A Parent’s Perspective on Campus Sexual Assault
Posted by On Monday, August 24, 2015

This piece is a guest post by Sheri Heitker Dixon, the founder of Keep Her Safe, an organization that helps parents and prospective students assess an institution’s attitudes and programs aimed at preventing sexual violence: “Our strategy is to make ‘safe from sexual assault’ a significant college selection criterion for parents and students, just like location, curriculum, cost, and other considerations.” Following on our recent webinar on involving parents in campus prevention efforts and Dr. Novak’s follow up post, “Why Parents Matter,” Heitker Dixon offers a parent’s perspective on what she is looking for in a school and what she would like to hear from campus leaders.

A Huffington Post headline forced me to think differently about sending my daughter to college. In February 2014, the college search was just beginning to show up on our radar. Most of the talk about college came from her high school guidance counselor and teachers with a focus on grades and encouragement to be involved in activities. We had talked casually about where she might go. A close friend promoted his alma mater, Duke. Her Florida Prepaid Tuition account assured a public Florida school would be completely paid for. There was the allure of urban schools in Boston and New York. We talked about her interests: neuroscience and theater. Even as a high school freshman, she was adamant that her hometown schools were not under consideration.

There are lots of questions to explore when making this decision. The question I wasn’t prepared for was the one asked in that Huffington Post headline: Why Are So Many Boys Leaving High School Thinking Rape Is Funny? The headline was jarring enough but the content of the article was horrifying to this mother of a teenage girl. The frequently cited, “1 in 5 college women will be assaulted” statistic was accompanied by a litany of incidents which were deeply misogynistic and dehumanizing in their objectification of female students.

I couldn’t wrap my head around the idea of sending my daughter into this environment. I worried some of these boys were already in her circle. While the issue of campus sexual assault gained much traction with the White House Task Force, Congress, student groups and national sexual assault organizations creating solutions and demanding change, I couldn’t find support for parents. All the groups indicated that parents need to be involved but there was no vehicle to support that.
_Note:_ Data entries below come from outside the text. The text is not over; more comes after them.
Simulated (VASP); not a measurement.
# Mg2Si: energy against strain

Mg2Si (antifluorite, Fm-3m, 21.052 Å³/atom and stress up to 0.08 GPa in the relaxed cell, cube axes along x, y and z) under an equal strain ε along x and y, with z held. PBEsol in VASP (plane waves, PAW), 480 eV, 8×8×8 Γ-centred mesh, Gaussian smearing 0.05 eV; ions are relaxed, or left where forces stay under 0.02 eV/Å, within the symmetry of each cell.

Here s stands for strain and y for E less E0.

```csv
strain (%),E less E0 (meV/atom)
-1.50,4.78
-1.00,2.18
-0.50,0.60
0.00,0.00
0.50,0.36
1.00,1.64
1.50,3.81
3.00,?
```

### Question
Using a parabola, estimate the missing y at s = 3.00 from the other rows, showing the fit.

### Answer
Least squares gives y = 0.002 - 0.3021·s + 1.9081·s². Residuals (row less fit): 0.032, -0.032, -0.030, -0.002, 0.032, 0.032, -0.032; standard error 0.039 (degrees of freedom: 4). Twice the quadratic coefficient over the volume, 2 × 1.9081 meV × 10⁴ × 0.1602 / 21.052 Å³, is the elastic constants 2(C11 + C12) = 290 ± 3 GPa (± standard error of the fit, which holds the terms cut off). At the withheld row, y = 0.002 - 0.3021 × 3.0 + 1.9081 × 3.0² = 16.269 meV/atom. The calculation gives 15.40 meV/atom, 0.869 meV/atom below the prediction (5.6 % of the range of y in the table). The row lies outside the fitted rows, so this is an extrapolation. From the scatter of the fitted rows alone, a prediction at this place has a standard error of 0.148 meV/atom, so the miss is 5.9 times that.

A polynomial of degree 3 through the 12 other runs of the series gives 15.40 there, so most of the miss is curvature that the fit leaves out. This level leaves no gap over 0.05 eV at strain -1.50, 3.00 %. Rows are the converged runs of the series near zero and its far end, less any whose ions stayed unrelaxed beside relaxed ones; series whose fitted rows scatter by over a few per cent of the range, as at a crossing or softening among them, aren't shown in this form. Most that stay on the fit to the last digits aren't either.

So I created my own protocol and founded Keep Her Safe to mobilize parents to press college and university administrations to make their campuses safe from sexual assault. Our family is looking at one of our largest purchases ever with a 4-year degree ranging from $50,000 to $250,000. I insist that my daughter’s safety be offered as part of the college package. Other parents are joining me in leveraging our purchasing power by using the Keep Her Safe Parent Toolkit to guide us through the process of assessing a school and then communicating to its administration that safe from sexual assault is a major selection criterion we are considering when choosing a school with our children.

Over the past couple of years this issue is gaining momentum, and rarely a day passes without some piece of campus sexual assault news. Much of the emphasis is on how schools handle sexual assault complaints. But as a parent, I’m much more concerned about what is being done to prevent sexual violence on campus. If my daughter is filing a complaint with a Title IX coordinator, that is a massive failure on the part of her school.

Of course, it’s important that complaints are handled effectively, perpetrators are punished, and victims services are available. But, media reports make clear that dealing with the aftermath of sexual assault is messy and difficult so it makes sense to devote resources to prevention.

I and the parents I work with want an environment where sexual assault is prevented. We also want to know administrators take our concerns seriously. I recently, have been heartened that some administrators are working to involve parents in prevention efforts. I attended the Campus Clarity webinar “Involving Parents in Sexual Assault Prevention” and read the follow-up article by Dr. Peter Novak “Why Parents Matter: New Partners in Sexual Assault Prevention.” The discussion included research to bolster the impact parents can have and provided ideas for getting them involved.

Just as the administrations are looking for parents to exert their influence on students, we are looking to the colleges and universities where we send our children to maximize their resources. The schools are uniquely poised to address this issue with education and training. We are looking for programs that:

  • Effectively conduct bystander training using processes with research based efficacy
  • Deliver the training in a variety of ways that may include combinations of online training, games and videos
  • Reinforce teachings with in-person sessions
  • Make training mandatory to all students
  • Discuss alcohol and drug use
  • Educate about affirmative consent
  • Deliver ongoing training throughout the year and to all levels
  • Have specific programs targeting the groups which are disproportionately involved in incidents of sexual violence—fraternities and athletes

Almost daily, postcards with photos of gorgeous campuses and happy, engaged students arrive for my daughter. She is getting excited. I’m feeling dread wondering about the dark side of the beautiful buildings and lush landscaping.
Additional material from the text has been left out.